You just can’t know the weight of “all we’ve ever known” unless you’ve carried it yourself.
I see you. I know you. I’m with you.

Truth and Peace.

I have been writing this story for about a year, in bits and pieces. In truth, I guess I’ve been writing it for 17 years. I’ve only recently come to understand why it is such a hard one to share and talk about openly. It’s not the lovely, heartwarming, uplifting vision born in the arms of a homecoming’s embrace. It’s not the hero who comes home but of the one who protects it while he or she is away. It’s not the story that everyone wants to hear and sometimes those stories are the ones that need to be told the most. And it’s not mine alone. Maybe that’s where we find our truth and peace – in the honest telling of it. In the light.
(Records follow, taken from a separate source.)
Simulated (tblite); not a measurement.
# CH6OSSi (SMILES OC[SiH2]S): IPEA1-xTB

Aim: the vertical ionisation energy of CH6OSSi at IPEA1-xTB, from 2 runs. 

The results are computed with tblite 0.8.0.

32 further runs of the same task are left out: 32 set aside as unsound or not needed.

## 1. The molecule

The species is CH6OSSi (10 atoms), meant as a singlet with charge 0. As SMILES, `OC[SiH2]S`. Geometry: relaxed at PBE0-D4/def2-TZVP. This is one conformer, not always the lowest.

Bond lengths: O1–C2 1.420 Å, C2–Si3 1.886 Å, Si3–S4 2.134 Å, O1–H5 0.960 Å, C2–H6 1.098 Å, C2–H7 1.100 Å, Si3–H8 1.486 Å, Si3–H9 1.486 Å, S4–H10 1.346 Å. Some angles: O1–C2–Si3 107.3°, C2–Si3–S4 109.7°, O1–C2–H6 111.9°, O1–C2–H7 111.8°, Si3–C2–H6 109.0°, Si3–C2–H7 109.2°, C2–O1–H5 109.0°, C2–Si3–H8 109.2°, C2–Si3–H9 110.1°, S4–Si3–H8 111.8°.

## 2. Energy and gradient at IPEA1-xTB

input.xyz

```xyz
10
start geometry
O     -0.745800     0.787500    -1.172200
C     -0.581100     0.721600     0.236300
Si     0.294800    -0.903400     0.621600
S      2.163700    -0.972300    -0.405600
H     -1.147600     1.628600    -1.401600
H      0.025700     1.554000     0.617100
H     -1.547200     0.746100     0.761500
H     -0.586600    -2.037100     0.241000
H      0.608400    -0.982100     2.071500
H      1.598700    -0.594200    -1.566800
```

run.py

In my darkest moments, I know where to go to find the light of my heart and soul.
On a dark night, under a sea of stars, the path that my feet somehow knew to take, to my destiny that waited in the shadows of a traffic light. Arms as wide as his smile. Waiting for me, waiting for him.
Where all is quiet on the homefront.



2 thoughts on “Quiet on the Homefront

  1. Wow! This is so emotionally charged that I am still reeling after reading it. Every life, family and circumstance is different yet the same. I admire your courage to speak about this. I would have to think it would be freeing to get a lot of that out. We don’t always know the cost of what our choices will be. At the end it sounds like a choice to love your husband and best friend was the only choice you could have really made, no matter the price. We as mothers always question how our choices affect our children and families. I find peace in knowing that my adult children always say they are grateful our family is whole and we are together. Sounds to me like you are a strong, incredible woman who has done what needed to be done. I salute you and pray your husband always comes home.